Unexpected result: Using an escape character to escape the character

hi marijn!

I’m once again hoping for your input to point me in the right direction.
I have a grammar to define key-value pairs, with some characters that need to be escaped when used in a key / value. one of those is a “position” operator, used to match a value at the beginning / end of a key.

To define the escaped character / position operator, I’m using

escapedCharacter { "\\" _ }
PositionOperator { "*" }

the problem I have is that when I want to escape the escape character, the second escape character still escapes the position operator.
e.g.:

foo = \\
-> first backslash escapes the second - all good

foo = \\*
-> first backslash escapes the second,
but the second also escapes the asterisk,
which should actually be detected as position operator

do you have an idea how I could best approach that issue? (stripped down version of the grammar, see below)

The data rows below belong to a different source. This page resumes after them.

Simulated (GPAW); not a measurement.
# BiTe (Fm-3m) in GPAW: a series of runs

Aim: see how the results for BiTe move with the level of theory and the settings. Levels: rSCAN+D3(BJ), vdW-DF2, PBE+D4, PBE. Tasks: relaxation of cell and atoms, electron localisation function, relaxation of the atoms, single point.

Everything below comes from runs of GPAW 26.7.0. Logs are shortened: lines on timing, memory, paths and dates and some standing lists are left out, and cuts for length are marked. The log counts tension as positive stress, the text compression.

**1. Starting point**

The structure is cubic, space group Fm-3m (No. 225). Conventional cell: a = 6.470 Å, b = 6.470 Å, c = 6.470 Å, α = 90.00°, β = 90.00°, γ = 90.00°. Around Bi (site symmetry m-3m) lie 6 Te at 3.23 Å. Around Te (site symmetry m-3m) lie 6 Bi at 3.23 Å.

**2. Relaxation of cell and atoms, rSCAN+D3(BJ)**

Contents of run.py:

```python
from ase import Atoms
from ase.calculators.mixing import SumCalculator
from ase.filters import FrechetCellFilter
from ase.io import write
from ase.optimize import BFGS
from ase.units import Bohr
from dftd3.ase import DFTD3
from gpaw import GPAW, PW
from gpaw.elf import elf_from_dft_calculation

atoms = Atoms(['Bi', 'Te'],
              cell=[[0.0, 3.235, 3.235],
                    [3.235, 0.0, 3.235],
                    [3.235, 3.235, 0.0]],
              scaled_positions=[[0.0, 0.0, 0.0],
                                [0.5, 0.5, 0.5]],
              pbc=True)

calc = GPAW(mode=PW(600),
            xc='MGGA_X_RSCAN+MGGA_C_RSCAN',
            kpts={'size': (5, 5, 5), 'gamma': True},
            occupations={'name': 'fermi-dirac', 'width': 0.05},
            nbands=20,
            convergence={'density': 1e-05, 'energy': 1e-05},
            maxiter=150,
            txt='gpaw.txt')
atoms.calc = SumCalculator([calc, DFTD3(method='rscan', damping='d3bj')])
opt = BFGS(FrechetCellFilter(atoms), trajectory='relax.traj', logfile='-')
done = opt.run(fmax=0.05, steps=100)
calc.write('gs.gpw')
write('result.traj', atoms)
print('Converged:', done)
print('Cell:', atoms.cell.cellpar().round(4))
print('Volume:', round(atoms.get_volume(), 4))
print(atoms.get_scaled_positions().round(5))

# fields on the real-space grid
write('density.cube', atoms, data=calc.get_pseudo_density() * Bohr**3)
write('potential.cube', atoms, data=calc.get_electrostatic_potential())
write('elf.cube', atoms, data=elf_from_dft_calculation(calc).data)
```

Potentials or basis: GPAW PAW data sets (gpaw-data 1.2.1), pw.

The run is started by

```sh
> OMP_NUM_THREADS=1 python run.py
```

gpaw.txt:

@top Filter { expression* }

expression { FilterStatement | space }

FilterStatement { FilterKey space* FilterValue }

FilterKey { Identifier }
FilterValue { (PositionOperator? Identifier PositionOperator?) | Boolean }

Boolean { @specialize<Identifier, "true" | "false"> }

@tokens {
  space { @whitespace }
  escapedCharacter { "\\" _ }
  
  PositionOperator { "*" }
  Identifier { (escapedCharacter | ![ ,])* (![ *,)] | escapedCharacter) }

  @precedence { space, PositionOperator, Identifier }
}

I think the problem is in this. These aren’t regular expressions, where the first branch that matches is taken—these are nondeterministic automata, which conceptually take all matching branches at the same time. So you’ll want to include the backslash in the negative groups (![\\ ,]) to make sure that branch doesn’t get taken for backslashes.

1 Like

ah, that makes so much sense!
thx for the explanation, works like a charm!